Clinton: Bush ‘flat wrong’ on Kyoto’s economic effects

U.N. Climate conference

? Former President Clinton told a global audience of diplomats, environmentalists and others Friday that the Bush administration is “flat wrong” in claiming that reducing greenhouse-gas emissions to fight global warming would damage the U.S. economy.

With a “serious disciplined effort” to develop energy-saving technology, he said, “we could meet and surpass the Kyoto targets in a way that would strengthen and not weaken our economies.”

Clinton, a champion of the Kyoto Protocol, the existing emissions-controls agreement opposed by the Bush administration, spoke in the final hours of a two-week U.N. climate conference at which Washington has come under criticism for its stand.

Most delegations appeared ready Friday to leave an unwilling United States behind and open a new round of negotiations on future cutbacks in the emissions.

“There’s no longer any serious doubt that climate change is real, accelerating and caused by human activities,” Clinton said. “We are uncertain about how deep and the time of arrival of the consequences, but we are quite clear they will not be good.”

Canadian officials said the U.S. delegation was displeased with the last-minute scheduling of the Clinton speech. But U.S. delegation chief Paula Dobriansky issued a statement saying events like Clinton’s appearance “are useful opportunities to hear a wide range of views on global climate change.”

The former president spoke between the official morning and afternoon plenary sessions of the conference, representing the William J. Clinton Foundation, which includes a climate-change program in its activities.

Former President Bill Clinton and Canadian Prime Minister Paul Martin, right, speak to reporters Friday at the U.N. climate conference in Montreal.

In the real work of the conference, delegates from more than 180 countries bargained behind closed doors until 6:30 a.m. Friday, making final adjustments to an agreement to negotiate additional reductions in carbon dioxide and other gases after 2012, when the Kyoto accord expires.

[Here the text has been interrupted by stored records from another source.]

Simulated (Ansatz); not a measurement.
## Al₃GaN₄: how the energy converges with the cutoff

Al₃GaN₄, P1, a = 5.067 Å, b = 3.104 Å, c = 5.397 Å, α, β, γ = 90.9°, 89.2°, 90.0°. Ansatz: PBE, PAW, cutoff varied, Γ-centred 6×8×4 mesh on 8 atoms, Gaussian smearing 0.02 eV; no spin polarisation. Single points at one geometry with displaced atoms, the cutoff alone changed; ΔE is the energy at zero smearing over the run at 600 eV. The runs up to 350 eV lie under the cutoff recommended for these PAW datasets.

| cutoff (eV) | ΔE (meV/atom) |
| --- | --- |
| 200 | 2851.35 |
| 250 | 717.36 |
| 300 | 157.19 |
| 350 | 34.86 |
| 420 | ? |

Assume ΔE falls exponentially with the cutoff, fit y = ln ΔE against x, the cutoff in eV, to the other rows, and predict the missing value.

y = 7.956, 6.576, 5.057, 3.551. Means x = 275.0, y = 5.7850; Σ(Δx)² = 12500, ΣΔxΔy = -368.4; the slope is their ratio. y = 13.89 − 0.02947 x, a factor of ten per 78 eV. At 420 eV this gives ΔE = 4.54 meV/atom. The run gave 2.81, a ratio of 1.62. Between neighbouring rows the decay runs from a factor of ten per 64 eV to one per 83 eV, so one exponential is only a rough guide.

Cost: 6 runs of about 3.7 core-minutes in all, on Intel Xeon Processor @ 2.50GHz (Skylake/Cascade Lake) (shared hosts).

Efforts by host-country Canada and others to draw the United States into the process were failing. The Bush administration says it favors a voluntary approach, not global negotiations, to deal with climate issues.

“It’s such a pity the United States is still very much unwilling to join the international community, to have a multilateral effort to deal with climate change,” said Kenya’s Emily Ojoo Massawa, chair of the African group of nations at the two-week long conference.